Within its claim to introduce the “biggest boost to animal welfare in a generation” this weekend, Keir Starmer’s Labour Party has allegedly promised to outlaw trail hunting, leading to widespread criticism.
After Tony Blair’s government enforced the Hunting Act in February 2005, hunts across the UK sought to retain their sense of community and infrastructure through trail hunting – a form of the sport that is entirely compliant with the new law.
Trail hunting, for those unfamiliar, involves the laying of a scent across the countryside which riders (on horseback or on foot) follow a manufactured scent along a pre-determined trail with hounds and/or beagles. This replicates a traditional hunt but without foxes being chased or killed – despite the relentless campaigns of disinformation championed by deceitful hunt saboteurs.
Simon Wild (West Sussex Hunt sabs) says to the BBC the Crawley & Horsham Hunt (CHH) have "changed out of all proportion" and are "like a show hunt for the rest of the country" for their engagement in trail hunting. Meanwhile, the West Sussex Hunt sabs Facebook page continues to contradict Mr Wild's claims.
Even Tony Blair came to deeply regret enforcing the 2004 Hunting Act, which he describes in his memoirs as “one of the domestic legislative measures I most regret.”
Only last December, it further transpired that Blair had been under immense pressure from animal rights activists to see the ban through.
Lord Mandelson made it public knowledge in December 2023 that animal rights campaigner Brian Davies, who founded the International Fund for Animal Welfare, had given the Labour Party a £1 million donation in 1996, one year before Blair’s first tenure as Prime Minister.
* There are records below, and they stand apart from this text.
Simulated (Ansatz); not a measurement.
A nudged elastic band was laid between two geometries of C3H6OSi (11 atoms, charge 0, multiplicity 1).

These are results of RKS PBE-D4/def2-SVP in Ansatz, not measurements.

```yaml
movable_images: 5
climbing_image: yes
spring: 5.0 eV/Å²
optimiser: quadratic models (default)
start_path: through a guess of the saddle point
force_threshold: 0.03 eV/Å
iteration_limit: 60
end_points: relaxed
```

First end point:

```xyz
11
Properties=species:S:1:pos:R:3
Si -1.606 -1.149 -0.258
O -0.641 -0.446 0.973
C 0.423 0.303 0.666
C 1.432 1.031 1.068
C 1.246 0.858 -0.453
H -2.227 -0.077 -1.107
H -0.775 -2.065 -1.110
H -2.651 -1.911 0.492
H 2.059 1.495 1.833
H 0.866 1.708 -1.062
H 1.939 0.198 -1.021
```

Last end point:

Mandelson himself said in an interview with Times Radio back in December: “And we got into a difficult situation where frankly we went a little bit too far – further than Blair wanted – in making this commitment in our manifesto. It was, frankly, under not duress but under some sort of pressure.”
“It wasn’t attractive and it’s not been repeated,” he continued.
Keir Starmer’s Labour appear close to repeating this same mistake.
However, the Labour Party needs to clarify its message to Britain’s rural population after shadow environment secretary Steve Reed claimed last week that Labour has wrongly pitted “city against village” in the past and promised rural communities that people from urban areas, such as himself, would not tell them how to “live their lives” if Labour enters No 10 in July.
While Labour’s policy details remain, for the moment, minimal and are not yet in the public domain, singer and campaigner Will Young offered freely his public support to the party as it prepared to unveil the plans under its animal welfare initiatives.
Unsurprisingly, the announcement has sparked criticism.
Countryside Alliance chief executive Tim Bonner said: “Labour’s continuing obsession with hunting shows that the party hasn’t changed. This new attack on trail hunting is pointless, prejudiced, and will fan the flames of an ugly culture war.”
Blair’s regretful 2004 Hunting Act, which banned traditional fox hunting, has already seen hunting wild mammals with dogs made illegal in England and Wales. Hundreds have already been convicted of the offence.
“There is no logical justification for a new law. It is utterly bizarre that Labour is now seeking to ban the activity that it told people they should be doing after it banned traditional hunting in 2005,” continued Mr Bonner.
Labour insists it wants to help rural communities after they have been abandoned by a Conservative Government.
However, the Countryside Alliance believes Labour’s hunting plans risk destroying a “critical part of the rural community.”
Mr Bonner said: “Hunts bind together people in some of the most remote and isolated areas of the countryside. They play a really important role as a social hub. The end of hunting would be devastating to many people.”
Labour’s manifesto is expected to be released this Thursday.